Every hotel has it quirks. Inexplicable artwork, rubber floors and bizarre cocktails, there are a lot of things to dislike about hotel rooms, even the fanciest and most expensive ones: temperamental air conditioning, toe-breaking doorjambs, ergonomically hellish “work spaces.”

And here’s another one: cardboard brochures. Nowadays, each and every hotel amenity, from room service to Wi-Fi, is hawked through one or more annoying advertisements displayed throughout the room. Cards, signs, menus, and assorted promotional materials—they’re everywhere: on the dresser, in the closet, on the pillows, in the bathroom. I wouldn’t mind if this laminated litter was placed unobtrusively, but it tends to be exactly in the way, and I resent having to spend five minutes after an exhausting red-eye, gathering up these diabolical doo-dads and heaving them into a corner where they belong. One’s first moments in a hotel room ought to feel welcoming, not confrontational.

Food and room service are another topic entirely. Speaking of West Africa, be careful never to dine too hungry at the Pullman Hotel in Dakar, Senegal, where the surly poolside waitress might, eventually, bring you the pizza you ordered ninety minutes ago, and where the in-room menu offers such delectables as:

Chief Salad
Roasted Beef Joint on Crusty Polenta
The Cash of The Day
Paving Stone of Thiof and Aromatic Virgin Sauce

That last one sounds like a chapter from a fantasy novel. Head instead to Le Layal, a great little Lebanese place up the street where, once you get past the “Testicles with Garlic” and the “Homos with Chopped Meat”, the menu is both coherent and tasty.

So the phones are open. If you’ve got comparable examples of hotel weirdness, feel free to share them in the comments section below.


UPDATE: November 15, 2014

Well, subsequent stays at the Novotel City Centre in Accra reveal that the “Novotel Collection” is more bountiful than we thought. We now have three contenders for the for strangest (worst?) hotel artwork of all time. Move over “O Captain,” you’ve got company. Down one floor, in room 302 we behold this remarkable creation. For now untitled, it appears to depict a severed robot head in the throes of a mind-meld with a giant strawberry…


And not to be outdone, also on the third floor, yet another demented masterpiece awaits us, perhaps the most impressive of the lot…

Novotel Art 3

We notice a consistency here — an opposing-panels “faces” theme — though somehow this unifying principle doesn’t make the pictures less ridiculous. How to choose a favorite?

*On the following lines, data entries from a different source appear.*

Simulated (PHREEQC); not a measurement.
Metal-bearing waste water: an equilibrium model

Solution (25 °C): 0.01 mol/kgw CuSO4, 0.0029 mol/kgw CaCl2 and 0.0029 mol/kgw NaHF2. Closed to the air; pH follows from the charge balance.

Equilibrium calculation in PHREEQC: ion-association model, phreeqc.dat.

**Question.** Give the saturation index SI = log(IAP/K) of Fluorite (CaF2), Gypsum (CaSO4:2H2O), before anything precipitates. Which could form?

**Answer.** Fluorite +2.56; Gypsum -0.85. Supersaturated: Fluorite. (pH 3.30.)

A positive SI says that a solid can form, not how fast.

Anyway here’s an idea. Maybe you should visit Ghana. If you’re considering a first-time trip to West Africa, I can’t recommend it more highly. It’s friendly, safe, affordable, and there’s tons to do.


Day 1: Arrival. Check in to your non-smoky room at the Novotel and enjoy the afternoon at leisure. Walk down to the Arts Center to try out your haggling skills, and maybe come away with one of those not-too-overpriced drums. Later have dinner at Tandoor, Africa’s best (and spiciest) Indian restaurant.

Day 2: Accra. Visit the Osu coffin makers, and finish the afternoon with a sundowner at Osekan, a seaside bar/restaurant not far from the hotel. Ghanaian food tonight at Buka, or at Asanka Local if you’re adventurous. If you’ve never had Ghanaian food, start easy and order the red-red, or the Jollof rice with chicken.

Day 3: Get an early start and head west to Elmina Castle, the famous slave castle about two-and-a-half hours west of Accra. (Skip Cape Coast Castle and head directly to Elmina, about 20 minutes further.) After a tour be sure to wander around the harborfront area. Get right down in there, onto the sand in into the little alleyways between the houses. After lunch continue west to the small town of Axim, near the border with Ivory Coast.

Visit Ghana

Days 4 and 5: Spend two nights at the Axim Beach Hotel, a rustic seaside place on a beautiful beach. Take some time to wander Axim town, with its ramshackle main street and nearby slave castle.

Day 6: Depart Axim early and head east to Cape Coast, stopping at Nzulezo floating village on the way. Once in Cape Coast grab a bus or tro-tro up to the frenetic city of Kumasi, about a five-hour drive away. Stay at the Four Villages Inn.

Days 7-8. From your base in Kumasi, take a tro-tro out each morning and visit the nearby Ashanti towns. Buy some Kente cloth and don’t forget your schnapps (this will make sense to you later).

Day 9. Fly back to Accra — no bus or tro-tro; you’ve had your fill of that — and spend your final night in room 420. Have a pizza and a crazy lady mojito.